If you want to know all about the NCAA divisions, you’ve come to the right place.
The NCAA has three division levels: Division I, Division II, and Division III.
To give you a better idea of the size and how these college divisions compare, about 187,000 student-athletes compete at the Division 1 level.
More than 124,375 student-athletes compete in Division 2 and Division 3, with just over 186,000 student-athletes on its various rosters. And that’s just the NCAA divisions.
There’s also the National Association of Intercollegiate Athletics (NAIA). The NAIA has 250 schools and, of course, many options at the junior college level for high school athletes. All divisions share some similarities, but each has aspects that make them unique.

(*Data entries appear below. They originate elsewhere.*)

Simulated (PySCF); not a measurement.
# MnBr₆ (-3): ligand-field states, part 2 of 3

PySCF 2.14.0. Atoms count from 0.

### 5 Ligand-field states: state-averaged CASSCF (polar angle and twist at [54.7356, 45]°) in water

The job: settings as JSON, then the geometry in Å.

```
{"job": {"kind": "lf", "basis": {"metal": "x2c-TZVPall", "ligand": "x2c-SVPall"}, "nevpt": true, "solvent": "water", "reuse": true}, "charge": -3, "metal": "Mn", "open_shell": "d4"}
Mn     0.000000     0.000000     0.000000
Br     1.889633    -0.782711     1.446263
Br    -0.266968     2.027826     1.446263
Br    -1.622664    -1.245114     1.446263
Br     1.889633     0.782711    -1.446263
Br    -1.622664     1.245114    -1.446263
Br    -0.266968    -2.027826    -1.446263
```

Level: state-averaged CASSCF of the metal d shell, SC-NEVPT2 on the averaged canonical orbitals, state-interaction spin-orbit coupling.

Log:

Student-athletes and parents should note that for the small percentage of high school athletes that end up playing at the D1 and D2 level, only about 57 percent of D1 athletes receive some type of athletics aid and D2 athletes fare just a little better at 60 percent that get athletics aid.
A Division 1 (D1) athlete is a student-athlete who participates in a college sports program that is a member of the NCAA Division 1. Division 1 is the highest level of college sports competition in the United States and includes many of the largest and most well-known universities and athletic programs.
D1 is short for Division 1. Division 1 programs offers the highest level of competition between the NCAA’s three divisions. Most Division 1 programs are found at large schools with big athletic budgets.
There are 363 NCAA D1 schools across the U.S. Division 1 schools have the largest athletic budgets and provide more scholarships compared to the other division levels.
There are many reasons athletes try for Division 1 colleges. Who wouldn’t want to compete at a large university in front of big crowds against some of the best athletes in their sport?
But playing in a D1 sport is not all glory. Training and practices take up most of your time. You won’t be able to have a part-time job, an internship, or vacation during spring break. You may even be volunteering when you’re not training, practicing, or studying.
Every moment of your day is accounted for. Many athletes stay on campus during the summer and take their most challenging classes then because they can devote more time to them. Some student-athletes feel separated from their classmates because they aren’t training as heavily as they are.
You live, breathe, and sweat your sport because that is what it takes to compete at the D1 level.
If you’re interested in D1, view NCSA’s list of the Best NCAA Division 1 College for student-athletes.
D1 stands for Division 1. It is the toughest division to get into and compete in. If you are on the roster of a Division 1 team, you are a Division 1 athlete.
Some of the country’s oldest and most prestigious schools make up the Ivy League. They are:
They rank among the top 20 NCAA Division 1 schools within the NCSA Power Rankings. And according to the NCAA, more than 8,000 student-athletes compete every year for these schools.
Most choose the Ivy League for its ultra-high level of competition in both athletics and academics. If an Ivy League school is on your target list, note that these schools do not award academic or athletic scholarships.
Financial aid is based on needs determined by the financial aid office at each school. Some schools will change their financial aid options yearly based on your grades and sports performance.
If you want a more balanced approach to college, consider a D2 program. Being a Division 2 athlete also requires a lot of training and practice, but less than D1.
There are still the demands all student-athletes face, but it is not as intense and rigorous as the year-round total commitment of a D1 athlete.
Additionally, you’re more likely to be rewarded with aid. 60% of D2 athletes receive athletic aid.
If you’re interested in D2, view NCSA’s list of the Best NCAA Division 2 College for student-athletes.
If you want to focus on academics as much as your sport, a D3 program is your best bet. This doesn’t mean you don’t train or practice. But it’s less demanding and intense than it would be at a D1 or D2 school. Academics are just as important as athletics in a D3 school.
A D3 program offers you a more well-rounded college experience. You’ll have a better chance to make friends outside your sport and feel more connected to your classmates.
View NCSA’s list of the Best NCAA Division 3 Colleges for student-athletes.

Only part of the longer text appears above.